Researchers recommend two paths to attack the problem: Preservation and education.
Preservation via Seed banks
Seed banks are exactly what they sound like: a safe place where plant seeds are stored and preserved for future use. The Svalbard Global Seed Vault in Norway maintains conditions that allow seeds to survive for hundreds of thousands of years. And CIAT has established a new seed bank called Future Seeds. There, CIAT’s collection of 68,000 beans, tropical forage and cassava seeds are stored. Future Seeds will eventually provide backup copies to the vault in Norway.

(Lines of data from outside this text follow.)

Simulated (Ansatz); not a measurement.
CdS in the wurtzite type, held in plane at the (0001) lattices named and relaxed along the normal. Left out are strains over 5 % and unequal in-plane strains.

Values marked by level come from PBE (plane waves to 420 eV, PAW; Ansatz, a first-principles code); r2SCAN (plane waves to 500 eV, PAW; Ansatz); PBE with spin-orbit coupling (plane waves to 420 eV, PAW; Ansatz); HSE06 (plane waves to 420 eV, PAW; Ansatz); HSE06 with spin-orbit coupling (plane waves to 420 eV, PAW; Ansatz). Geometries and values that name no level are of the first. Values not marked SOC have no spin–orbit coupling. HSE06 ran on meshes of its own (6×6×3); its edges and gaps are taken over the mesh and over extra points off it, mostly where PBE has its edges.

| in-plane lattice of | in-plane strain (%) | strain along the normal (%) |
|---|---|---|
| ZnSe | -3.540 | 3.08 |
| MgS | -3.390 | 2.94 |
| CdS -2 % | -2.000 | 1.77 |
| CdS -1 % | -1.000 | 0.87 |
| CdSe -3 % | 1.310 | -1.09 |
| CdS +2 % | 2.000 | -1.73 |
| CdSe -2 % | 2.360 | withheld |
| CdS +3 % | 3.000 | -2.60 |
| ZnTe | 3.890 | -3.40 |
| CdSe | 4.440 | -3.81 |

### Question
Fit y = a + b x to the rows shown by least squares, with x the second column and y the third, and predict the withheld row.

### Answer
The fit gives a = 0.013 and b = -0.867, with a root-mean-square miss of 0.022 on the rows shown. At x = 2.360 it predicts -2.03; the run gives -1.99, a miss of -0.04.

Public Education via Botanic Gardens
An increase in public awareness and education about the problem of plant blindness, typically provided at botanic gardens, is also important. There are 3,500 botanic gardens in the world, and they are home to about a third of all known plant species. They employ more than 60,000 experts in the fields of horticulture, conservation and public education. Visitors to botanic gardens top 250 million people every year. All of these factors make them the perfect place to educate people of all ages. In particular, scientists hope to excite the next generation of young minds and attract them to the plant sciences.
The Forest for the Trees
It’s difficult to change the way we perceive our surroundings. Especially if we are so focused on the minutiae of our daily existence, we fail to see the bigger picture. But CIAT’s work to engage the public and raise awareness of this little-discussed (yet ultimately grave) problem strives to alter that perception. And with their simultaneous work to preserve endangered plant life for future generations, perhaps at some point “plant blindness” will become an irrelevant term; an eradicated human condition.